Benjamin A. Gochberg
Valley Voices

I was 17 years old and working three jobs during the summer. At 7.30 a.m., the call schedule at the small telemarketing firm where I spent my waking hours would start. My team and I would call people on their landlines (this was 2001) in order to gain consent to ship them a free cell phone that had a two year contract attached. There was no training and the calls were grueling. The 10-minute break allowed by law consisted of every salesperson in the building walking onto a nearby patio and chain-smoking. I didn’t smoke, so I would take a lap.
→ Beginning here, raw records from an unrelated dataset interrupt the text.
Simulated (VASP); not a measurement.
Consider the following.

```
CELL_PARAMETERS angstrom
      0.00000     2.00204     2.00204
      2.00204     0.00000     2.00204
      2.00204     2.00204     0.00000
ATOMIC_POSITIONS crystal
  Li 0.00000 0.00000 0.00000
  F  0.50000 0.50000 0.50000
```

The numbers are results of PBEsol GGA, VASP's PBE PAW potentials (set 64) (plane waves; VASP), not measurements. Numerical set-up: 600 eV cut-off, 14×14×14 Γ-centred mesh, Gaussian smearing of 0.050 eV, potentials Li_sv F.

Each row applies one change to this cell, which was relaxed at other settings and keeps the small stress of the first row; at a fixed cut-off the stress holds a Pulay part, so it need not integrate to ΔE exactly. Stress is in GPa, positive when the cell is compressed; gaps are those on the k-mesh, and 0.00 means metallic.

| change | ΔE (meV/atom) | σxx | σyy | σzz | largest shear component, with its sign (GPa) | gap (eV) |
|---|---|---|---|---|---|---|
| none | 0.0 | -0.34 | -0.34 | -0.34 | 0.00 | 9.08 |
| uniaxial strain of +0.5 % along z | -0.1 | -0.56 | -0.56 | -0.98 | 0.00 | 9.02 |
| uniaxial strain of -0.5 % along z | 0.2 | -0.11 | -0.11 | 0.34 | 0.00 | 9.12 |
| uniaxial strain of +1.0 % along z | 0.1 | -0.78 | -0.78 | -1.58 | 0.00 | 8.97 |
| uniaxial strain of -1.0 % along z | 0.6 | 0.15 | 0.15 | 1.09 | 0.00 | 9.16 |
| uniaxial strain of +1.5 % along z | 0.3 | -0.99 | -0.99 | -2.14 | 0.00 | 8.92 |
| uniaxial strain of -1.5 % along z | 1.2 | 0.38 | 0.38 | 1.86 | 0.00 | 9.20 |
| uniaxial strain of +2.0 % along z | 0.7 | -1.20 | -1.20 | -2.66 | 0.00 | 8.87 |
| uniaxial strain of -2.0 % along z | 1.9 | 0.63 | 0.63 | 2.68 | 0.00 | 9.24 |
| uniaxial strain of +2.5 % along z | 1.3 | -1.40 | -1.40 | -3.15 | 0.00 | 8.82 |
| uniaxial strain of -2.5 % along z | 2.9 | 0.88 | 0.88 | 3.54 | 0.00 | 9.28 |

After a month or so of calling for exactly eight hours a day, then going to one of my second jobs until 9 or 10 at night, I started to get bored. The only thing I could think to do was start to perform my calls in different accents. Incredibly, though my dialect impersonations were downright awful, this activity spiced things up. In addition, the engagement level from the people I called increased. My sales went up, but my conscience, and our call auditing team, eventually caught up to me. It just wasn’t authentic.

The more I considered the tactics that many top salespeople were using at the firm, the more I realized that authenticity was a core issue regardless of your accent. I finished out the summer at the job and was grateful to leave for school.



I’m glad I had that lesson as a teenager. As I look around our business world today, it has become even more apparent that much of the fear and uncertainty we bump into is a result of the separation between our public selves and our authentic selves.

Occasionally I’ll find someone who is the exact same on the inside as they are on the outside, and these people tend to become part of my inner circle. We do business together. I’ll clarify: It doesn’t matter if we have similar goals, beliefs or political views. All I need to know is that who they claim to be is actually who they are (or at least, who they are trying to become).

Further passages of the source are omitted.